Globalization: Hurting the U.S. Debt

$17,935,225,650,637. Taking a screenshot of the U.S. Debt Clock, that is the U.S. National Debt. 17, nearly 18, trillion dollars. Most people cannot even comprehend what 17 billion dollars is. There are many reasons to blame but I am going to focus on one in particular, which is the U.S. Corporate income tax rate.
The United States has the highest corporate income tax rate in the world. Currently, the tax rate is at 39.1%. This would not be a problem if there were no other tax rates to compare it to. Before there was technology that allowed any information to be accessed, instantly, at any time, before high end products could be made for pennies on the dollar in other parts of the world, this might seem like a fair rate. 39.1% is a small bit to pay for making millions and millions of dollars. Unless, of course, you can base your corporation out of Ireland, in which case you only pay 12.5%. This would seem like a no brainer.

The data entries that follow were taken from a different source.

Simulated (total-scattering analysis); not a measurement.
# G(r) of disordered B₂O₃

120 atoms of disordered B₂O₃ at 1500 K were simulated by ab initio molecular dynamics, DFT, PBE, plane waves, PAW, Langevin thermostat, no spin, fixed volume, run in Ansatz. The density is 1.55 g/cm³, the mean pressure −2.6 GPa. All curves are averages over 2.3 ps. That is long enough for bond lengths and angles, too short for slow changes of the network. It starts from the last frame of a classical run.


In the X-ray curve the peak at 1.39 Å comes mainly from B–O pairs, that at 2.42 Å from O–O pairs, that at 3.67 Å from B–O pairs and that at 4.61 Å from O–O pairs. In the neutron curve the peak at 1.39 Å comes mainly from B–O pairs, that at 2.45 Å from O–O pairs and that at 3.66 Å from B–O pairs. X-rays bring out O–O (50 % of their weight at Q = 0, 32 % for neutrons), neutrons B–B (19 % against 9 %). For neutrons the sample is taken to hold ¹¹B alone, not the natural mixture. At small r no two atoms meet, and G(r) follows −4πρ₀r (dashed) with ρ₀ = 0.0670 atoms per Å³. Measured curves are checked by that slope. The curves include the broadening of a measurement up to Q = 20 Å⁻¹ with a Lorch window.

Everything is more accessible throughout the entire world thanks to globalization. Ideas and products flow from one country to another in the blink of an eye. Whether you base your corporation out of Ireland or the
 
U.S., you can still sell your products throughout the entire world. It is also worth noting that you can make your products anywhere in the world too. The high manufacturing cost in the U.S. is a big disadvantage but that is a discussion for another time. The high corporate income tax rate really puts U.S. Corporations at a disadvantage. Not only does it put corporations here at a disadvantage, it drives some corporations away and it most certainly does not help attract companies to the United States.
Just take a look at Burger King. When Burger King originally was looking into buying Tim Horton's (a Canadian company) they were going to move their Headquarters to Canada. Canada happens to have a lower corporate income tax rate than the U.S.
Burger King did not end up moving its headquarters to Canada but if it did, that would be a lot of tax income that would be sorely missed. Although Burger King did not move its headquarters, some corporations have. This loss of tax income does nothing other than increase the U.S. national debt.
If the United States lowered their corporate income tax rates, corporations would not want to move their headquarters to other places. It would even give new corporations a reason to base their companies out of the United States rather than starting up in a different country. The more corporations that decide to keep their headquarters or first base their headquarters in the U.S., the more tax income there would be. The more tax income, the lower the national debt. It is as easy as that.
However, lowering the U.S. corporate income tax rate is a lot easier said than done. If a politician says they are going to lower the corporate income tax rate, millions of working class families won't really understand how that will help. They will see it as the wealthy politicians giving a break to their CEO buddies. There goes millions of votes right out the window. What they don't realize is that the consumers of the corporations are already footing the bill for the high taxes. If the corporate income tax was lowered, the prices of the goods and services would drop, which would help out the millions of working class families. Not only would it drop the prices of the goods and services, it would bring in new corporations. Bringing in the new corporations would help everyone by increasing the tax income and lowering the debt.